Wukong Framework for Not Safe For Work Detection in Text-to-Image systems

Text-to-Image (T2I) generation is a popular AI-generated content (AIGC) technology enabling diverse and creative image synthesis. However, some outputs may contain Not Safe For Work (NSFW) content (e.g., violence), violating community guidelines. Detecting NSFW content efficiently and accurately, known as external safeguarding, is essential. Existing external safeguards fall into two types: text filters, which analyze user prompts but overlook T2I model-specific variations and are prone to adversarial attacks; and image filters, which analyze final generated images but are computationally costly and introduce latency. Diffusion models, the foundation of modern T2I systems like Stable Diffusion, generate images through iterative denoising using a U-Net architecture with ResNet and Transformer blocks. We observe that: (1) early denoising steps define the semantic layout of the image, and (2) cross-attention layers in U-Net are crucial for aligning text and image regions. Based on these insights, we propose Wukong, a transformer-based NSFW detection framework that leverages intermediate outputs from early denoising steps and reuses U-Net's pre-trained cross-attention parameters. Wukong operates within the diffusion process, enabling early detection without waiting for full image generation. We also introduce a new dataset containing prompts, seeds, and image-specific NSFW labels, and evaluate Wukong on this and two public benchmarks. Results show that Wukong significantly outperforms text-based safeguards and achieves comparable accuracy of image filters, while offering much greater efficiency.

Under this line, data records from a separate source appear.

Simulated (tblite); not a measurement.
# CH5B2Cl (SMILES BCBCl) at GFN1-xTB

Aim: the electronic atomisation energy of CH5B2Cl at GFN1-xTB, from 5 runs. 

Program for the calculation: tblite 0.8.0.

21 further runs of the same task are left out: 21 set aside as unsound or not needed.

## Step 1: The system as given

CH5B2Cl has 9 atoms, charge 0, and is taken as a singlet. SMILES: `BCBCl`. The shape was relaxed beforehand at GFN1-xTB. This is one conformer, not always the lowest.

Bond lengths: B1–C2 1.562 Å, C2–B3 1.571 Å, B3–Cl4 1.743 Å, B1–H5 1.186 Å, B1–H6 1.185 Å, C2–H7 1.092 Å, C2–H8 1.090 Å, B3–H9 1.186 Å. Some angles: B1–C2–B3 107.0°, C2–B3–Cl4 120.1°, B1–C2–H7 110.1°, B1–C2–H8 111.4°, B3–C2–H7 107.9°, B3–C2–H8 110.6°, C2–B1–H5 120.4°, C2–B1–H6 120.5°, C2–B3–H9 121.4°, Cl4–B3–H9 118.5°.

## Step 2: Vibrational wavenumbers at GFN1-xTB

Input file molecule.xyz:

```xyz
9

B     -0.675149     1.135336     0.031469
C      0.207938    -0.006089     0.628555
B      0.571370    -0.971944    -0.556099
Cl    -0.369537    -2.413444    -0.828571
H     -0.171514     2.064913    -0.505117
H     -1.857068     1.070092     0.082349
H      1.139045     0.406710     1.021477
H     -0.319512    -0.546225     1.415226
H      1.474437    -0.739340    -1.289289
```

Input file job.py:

翻译：文生图（T2I）生成是一种流行的AI生成内容（AIGC）技术，能够实现多样化和创造性的图像合成。然而，部分输出可能包含非安全工作场所（NSFW）内容（例如暴力），违反社区准则。高效准确地检测NSFW内容（即外部安全防护）至关重要。现有的外部防护措施分为两类：文本过滤器（分析用户提示但忽略T2I模型特有的变体且易受对抗性攻击）和图像过滤器（分析最终生成图像但计算成本高且引入延迟）。扩散模型作为现代T2I系统（如Stable Diffusion）的基础，通过采用包含ResNet和Transformer块的U-Net架构进行迭代去噪来生成图像。我们观察到：（1）早期去噪步骤定义了图像的语义布局；（2）U-Net中的交叉注意力层对于对齐文本和图像区域至关重要。基于这些发现，我们提出Wukong——一个基于Transformer的NSFW检测框架，该框架利用早期去噪步骤的中间输出并重用U-Net预训练的交叉注意力参数。Wukong在扩散过程内部运行，无需等待完整图像生成即可实现早期检测。我们还引入了一个包含提示、种子和图像特定NSFW标签的新数据集，并在此数据集及两个公共基准上评估Wukong。结果表明，Wukong显著优于基于文本的防护措施，并达到与图像过滤器相当的准确度，同时提供更高的效率。